We create the mdp, the policy, and set some hyperparameters:

# MDP
horizon = 500
gamma = 0.99
gamma_eval = 1.
mdp = DMControl('walker', 'stand', horizon, gamma)

# Policy
policy_class = OrnsteinUhlenbeckPolicy
policy_params = dict(sigma=np.ones(1) * .2, theta=.15, dt=1e-2)

# Settings
initial_replay_size = 500
max_replay_size = 5000
batch_size = 200
n_features = 80
tau = .001

Note that the policy is not instatiated in the script, since in DDPG the instatiation is done inside the algorithm constructor.

We create the actor and the critic approximators:

# Approximator
actor_input_shape = mdp.info.observation_space.shape
actor_params = dict(network=ActorNetwork,
                    n_features=n_features,
                    input_shape=actor_input_shape,
                    output_shape=mdp.info.action_space.shape)

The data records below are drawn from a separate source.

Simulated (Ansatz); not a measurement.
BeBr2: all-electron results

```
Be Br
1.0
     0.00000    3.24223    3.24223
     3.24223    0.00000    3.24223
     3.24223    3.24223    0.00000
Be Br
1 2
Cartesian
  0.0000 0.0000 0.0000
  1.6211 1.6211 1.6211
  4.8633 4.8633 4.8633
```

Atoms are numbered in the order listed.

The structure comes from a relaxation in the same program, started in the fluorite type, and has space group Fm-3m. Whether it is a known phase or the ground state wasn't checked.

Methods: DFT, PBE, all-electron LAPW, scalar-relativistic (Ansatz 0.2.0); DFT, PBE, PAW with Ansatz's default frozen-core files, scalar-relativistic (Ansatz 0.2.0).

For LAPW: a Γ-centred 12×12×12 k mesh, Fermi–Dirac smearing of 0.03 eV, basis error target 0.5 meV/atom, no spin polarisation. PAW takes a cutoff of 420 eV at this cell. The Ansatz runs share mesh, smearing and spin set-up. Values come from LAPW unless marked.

actor_optimizer = {'class': optim.Adam,
                   'params': {'lr': 1e-5}}

critic_input_shape = (actor_input_shape[0] + mdp.info.action_space.shape[0],)
critic_params = dict(network=CriticNetwork,
                     optimizer={'class': optim.Adam,
                                'params': {'lr': 1e-3}},
                     loss=F.mse_loss,
                     n_features=n_features,
                     input_shape=critic_input_shape,
                     output_shape=(1,))

Finally, we create the agent and the core:

# Agent
agent = DDPG(mdp.info, policy_class, policy_params,
             actor_params, actor_optimizer, critic_params,
             batch_size, initial_replay_size, max_replay_size,
             tau)

# Algorithm
core = Core(agent, mdp)

As in DQN, we alternate learning and evaluation steps:


# Fill the replay memory with random samples
core.learn(n_steps=initial_replay_size, n_steps_per_fit=initial_replay_size)

# RUN
n_epochs = 40
n_steps = 1000
n_steps_test = 2000

dataset = core.evaluate(n_steps=n_steps_test, render=False)
J = compute_J(dataset, gamma_eval)
print('Epoch: 0')
print('J: ', np.mean(J))

for n in range(n_epochs):
    print('Epoch: ', n+1)
    core.learn(n_steps=n_steps, n_steps_per_fit=1)
    dataset = core.evaluate(n_steps=n_steps_test, render=False)